The man called Jesus withdrew his hand. The ear, the very same ear, was back on the wounded's head, no longer wounded!  No longer bleeding.  Seamlessly mended back to flesh.

I sunk lower into the leaves to see. Surely my eyes failed me.  No!  It was true, the very same ear that was just sliced and wicked off, then touched by the Rabbi, was back on the man's head!  How could it be?!

I shook with belief.  Startled with awe.  As if beholding God for the first time, with my very own eyes, with my very own soul.  Surely this man must be the Christ!  Surely this Rabbi Jesus was the Son of God!

I nearly fell from the tree in my realized state, overtaken by the miracle and the majesty, by the whole seen of this Lord before me!  I wanted to meet him, to greet him, to see him.  To know him!

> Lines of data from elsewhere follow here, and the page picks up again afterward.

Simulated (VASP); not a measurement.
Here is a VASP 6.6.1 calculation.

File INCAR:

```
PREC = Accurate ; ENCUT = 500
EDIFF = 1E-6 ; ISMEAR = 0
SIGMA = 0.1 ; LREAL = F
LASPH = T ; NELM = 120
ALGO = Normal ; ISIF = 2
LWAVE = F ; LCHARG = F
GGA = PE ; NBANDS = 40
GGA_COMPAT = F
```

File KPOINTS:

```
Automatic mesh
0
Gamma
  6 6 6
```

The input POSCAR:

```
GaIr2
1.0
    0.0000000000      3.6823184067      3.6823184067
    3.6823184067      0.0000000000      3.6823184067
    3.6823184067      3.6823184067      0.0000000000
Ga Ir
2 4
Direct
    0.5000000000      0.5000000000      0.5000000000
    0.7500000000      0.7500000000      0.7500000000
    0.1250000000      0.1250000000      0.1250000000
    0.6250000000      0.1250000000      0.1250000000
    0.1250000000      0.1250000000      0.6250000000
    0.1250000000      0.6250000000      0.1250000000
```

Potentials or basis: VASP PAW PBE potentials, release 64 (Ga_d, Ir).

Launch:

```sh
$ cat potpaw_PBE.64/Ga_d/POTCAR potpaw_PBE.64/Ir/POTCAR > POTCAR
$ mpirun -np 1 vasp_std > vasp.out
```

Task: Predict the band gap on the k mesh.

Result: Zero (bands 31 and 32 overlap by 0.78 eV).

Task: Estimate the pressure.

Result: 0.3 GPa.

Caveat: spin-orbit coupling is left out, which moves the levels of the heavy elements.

I looked back at the servant again, he was lacing his fingers around his ear, eyes widely staring at the Rabbi.  His mouth hung open, shock and amazement overtaken his composure.  Sure enough, no blood on his hands.  He seemed to concentrate, lean this way then that, testing the hearing, as if squinting to use his ear, face registering with wonder.

The crowd went back to manic, rumbling and shoving and demanding arrest.  The soldiers twisted the Rabbi's arms, skewing his limbs behind him though silent he stayed.  The high priests and scribes and elders viciously spit accusations and with hatred yanked him down the hill.

The disciples, the men who knew him, all fled.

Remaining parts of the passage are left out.